A Golden Casket

It was late on a lovely Friday night, a week before Christmas, that she gave up her fight. Marque 1 had been going to take her out for a cuddle but when he lifted the hood from her bed area she was no longer for the cuddling. He beckoned to me to come and have a look. We knew it was imminent. We were all prepared. Until. I had to steel myself. There she lay on her soft pink cotton wool bedding, unmoving. A deep guttural sob came from somewhere. I looked around the room to discover that it was not him in the corner nor marque 1 himself but perhaps someone closer to home that seemed to be over-reacting. We were ready for this, remember? A steady decline. A rasping squawking noise. Falling asleep in our hands. And yet. I felt utterly nauseous at the idea of delivering this news to marque 2, her owner, and indeed all the others.

‘Leave it until the morning’ the corner voice said. ‘It would be too unsettling to tell them now’. Yeah, right. There was no way I could keep this from marque 2. Unconscionable. I trod heavily up the stairs. He was tucked up watching a You Tube video. I took a deep breath, stroked his back, delivered the dread as well as I could, heard a stifled sob, from that unintended source again, and then brought him down to see her. I’m aware that the death of a much loved pet is harrowing but ultimately good. It’s a good way, I’ve been told, for them to learn about death. Then again, I’m sure it has something to do with how the adults role model dealing with it. So far I was pretty sure that I was failing them, spectacularly.

It was the next day, when I was hunting for the perfect casket to bury her in that it dawned on me. It was as I stood in M & S asking an assistant at a display stand if she had any of the little golden oval boxes with the expensive Christmas truffles, empty, that I could have.

‘For the kids, you see, they’ve to bury their hamster today and it’s a perfect size and shape and…’ Her eyes were glistening looking at me, reading me as I gabbled on, croaky voiced, and I knew it then. My despairing was about the hamster and not about the hamster. It was about other losses too. Bringing the rawness singing from the core.

 

There were no empty golden little boxes. Other things were produced in an attempt to assuage me.  But they wouldn’t do at all, at all. The box was purchased. Nine salted caramel dark chocolate dusted truffles were consumed, at a euro a pop, and the perfect casket was prepared. But we were not yet ready to bury her. Take your time, I told marque 2. There’s no need to rush this. And so she stayed, lying in state, for one more night with us.

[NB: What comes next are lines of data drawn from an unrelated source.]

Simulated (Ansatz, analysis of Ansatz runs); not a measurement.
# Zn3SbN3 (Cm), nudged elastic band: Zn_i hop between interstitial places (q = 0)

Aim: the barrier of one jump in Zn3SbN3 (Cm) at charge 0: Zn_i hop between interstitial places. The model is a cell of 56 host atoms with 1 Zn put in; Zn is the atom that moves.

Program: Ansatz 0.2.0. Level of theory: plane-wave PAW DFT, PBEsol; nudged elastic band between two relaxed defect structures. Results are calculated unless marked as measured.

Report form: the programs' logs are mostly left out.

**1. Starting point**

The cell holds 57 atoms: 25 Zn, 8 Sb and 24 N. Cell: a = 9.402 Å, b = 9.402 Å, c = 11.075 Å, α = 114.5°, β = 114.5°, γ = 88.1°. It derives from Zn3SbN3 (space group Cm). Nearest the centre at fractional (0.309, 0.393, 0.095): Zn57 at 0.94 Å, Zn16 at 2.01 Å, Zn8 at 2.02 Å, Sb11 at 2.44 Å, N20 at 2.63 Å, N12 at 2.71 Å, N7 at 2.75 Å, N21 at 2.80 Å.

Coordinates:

The burial was a beautiful moment that will remain with us. At dusk on the Sunday we all gathered around the bottom of the garden. Once the deep hole was dug we stood back, us parents, and watched. She was carefully lowered. They put rocks over the golden box to deter scavengers. Then marque 2 shovelled the earth back and offered the spade to his brothers for a turn each. It was eerie in a way, watching them, their silhouettes, acting with such cohesive solemnity. A flash of things to come. Then the spade was offered to us and we did our little bit. That night the celebration of her time with us began. We sat around the fire sharing curries and memories, laughter without tears. Every so often though someone would go to the back door and peep out into the dark, oh so cold night. ‘It’s good that it’s cold’ I heard myself saying, but not believing. ‘Less chance of a grave robbery’.

It was the little things over the days that followed that got to us. I couldn’t look at, much less purchase, broccoli or cucumber, which she loved. Her little bowl with her last bits of food. Do we just chuck it out? Her water bottle, water still in it? Some adult around here will probably take charge, know exactly what to do with it all I thought. So the cage with everything, as was, got stored under the table for a while. Until the unbitten cucumber fossilised and we copped on that she wasn’t about to surprise us all, like in many dreams that were being had, and pop out of her bed for some fun.

Time. Humour. The quest for another pet. Of a very different sort. These have been the cure alls. Two weeks later we were travelling West for New Year’s. A little bit sick leaving her all alone to mind the fort. But then marque 4 pipes up:

‘Wait a second, whose going to feed her, the birds? Or will she be the one feeding them?’ Three rows of laughter and a foot pressed hard on the accelerator. There are more adventures to begin.